While Dylan has largely retreated from public life, Cole has stepped back into prominence. He maintains an Instagram account that documents fans who attempt to photograph him. He stars in Riverdale, arguably one of the most talked-about shows of the decade. Interestingly, he also continues with the antics that dominated his early red carpet interviews, goofing off during press junkets, or broadcasting the apathy he feels for the show in which he currently stars. He’s also had multiple cheating allegations hurled at him, which he’s fervently denied. An ex-girlfriend has also claimed he allegedly emotionally abused her. Still, his career persists, in all its jocularity, to borrow the words of Jezebel EIC Julianne Escobedo Shepherd.
What’s most interesting about the Sprouses, in the end, is what didn’t happen to them. Throughout the Suite Life-era, then their college years, and even as adults, the Sprouses have largely bypassed the omnipresent gaze of the tabloid press that thrusts up out of Los Angeles like the Eye of Sauron. Past “scandals,” like Cole’s social experiment on Tumblr, or Dylan’s nudes, are forgotten or seen as quirky pop culture artifacts born of even quirkier former child stars.
Unlike their former co-workers, the Sprouse twins have lived their adulthood largely uninterrupted by fanatical paparazzi or an inquisitive public. In fact, the most interested anyone has been in their lives, as of recently, has to do with their girlfriends. (Or ex-girlfriends, as far as Lili Reinhart is concerned.) Male aging is neither scandalous nor shocking, and the boys’ transition from pre-pubescent child actors to sex-having adults went mostly unquestioned. As such, they have grown up without the usual narratives endured by starlets superimposed over their personal lives: a loss of virginity, the ensuing terror of sexuality, and the influence that chaos has over young fans.
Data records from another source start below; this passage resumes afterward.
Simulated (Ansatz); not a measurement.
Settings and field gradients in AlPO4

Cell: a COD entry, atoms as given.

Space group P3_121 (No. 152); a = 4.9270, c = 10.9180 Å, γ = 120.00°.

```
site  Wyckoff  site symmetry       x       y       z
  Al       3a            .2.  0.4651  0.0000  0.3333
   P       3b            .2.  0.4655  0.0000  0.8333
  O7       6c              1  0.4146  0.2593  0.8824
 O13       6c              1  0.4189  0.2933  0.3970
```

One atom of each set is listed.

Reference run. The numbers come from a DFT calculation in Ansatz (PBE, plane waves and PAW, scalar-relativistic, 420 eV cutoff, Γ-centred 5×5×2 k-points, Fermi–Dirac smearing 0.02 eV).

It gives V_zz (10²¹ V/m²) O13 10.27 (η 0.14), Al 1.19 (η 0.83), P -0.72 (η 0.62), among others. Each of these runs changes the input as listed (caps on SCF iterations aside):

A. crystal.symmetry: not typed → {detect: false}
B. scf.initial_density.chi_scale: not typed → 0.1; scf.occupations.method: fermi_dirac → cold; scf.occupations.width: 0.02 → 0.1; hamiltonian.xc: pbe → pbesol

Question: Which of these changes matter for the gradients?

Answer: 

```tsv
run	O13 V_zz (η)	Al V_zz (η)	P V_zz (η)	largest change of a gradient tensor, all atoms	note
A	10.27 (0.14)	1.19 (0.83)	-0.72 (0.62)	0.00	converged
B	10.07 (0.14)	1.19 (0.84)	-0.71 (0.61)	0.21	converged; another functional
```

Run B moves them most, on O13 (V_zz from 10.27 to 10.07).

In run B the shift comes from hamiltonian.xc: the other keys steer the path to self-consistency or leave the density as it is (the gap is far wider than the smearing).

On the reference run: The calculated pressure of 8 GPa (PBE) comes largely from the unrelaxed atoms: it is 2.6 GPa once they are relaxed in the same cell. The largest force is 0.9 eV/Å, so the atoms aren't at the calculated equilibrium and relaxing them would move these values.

Imagine if the women once shackled to the ‘aughts Disney monolith had been afforded the space the Sprouse twins have carved out for themselves: to learn, to grow, to shed their old selves without resistance. The last decade in pop culture would have been unimaginably different, absent the innumerable scandals the likes of Miley Cyrus or Demi Lovato have found themselves embroiled in. The Sprouses, quite simply, thrived because of the inherently masculinized nature of their career. It’s all so frustratingly predictable.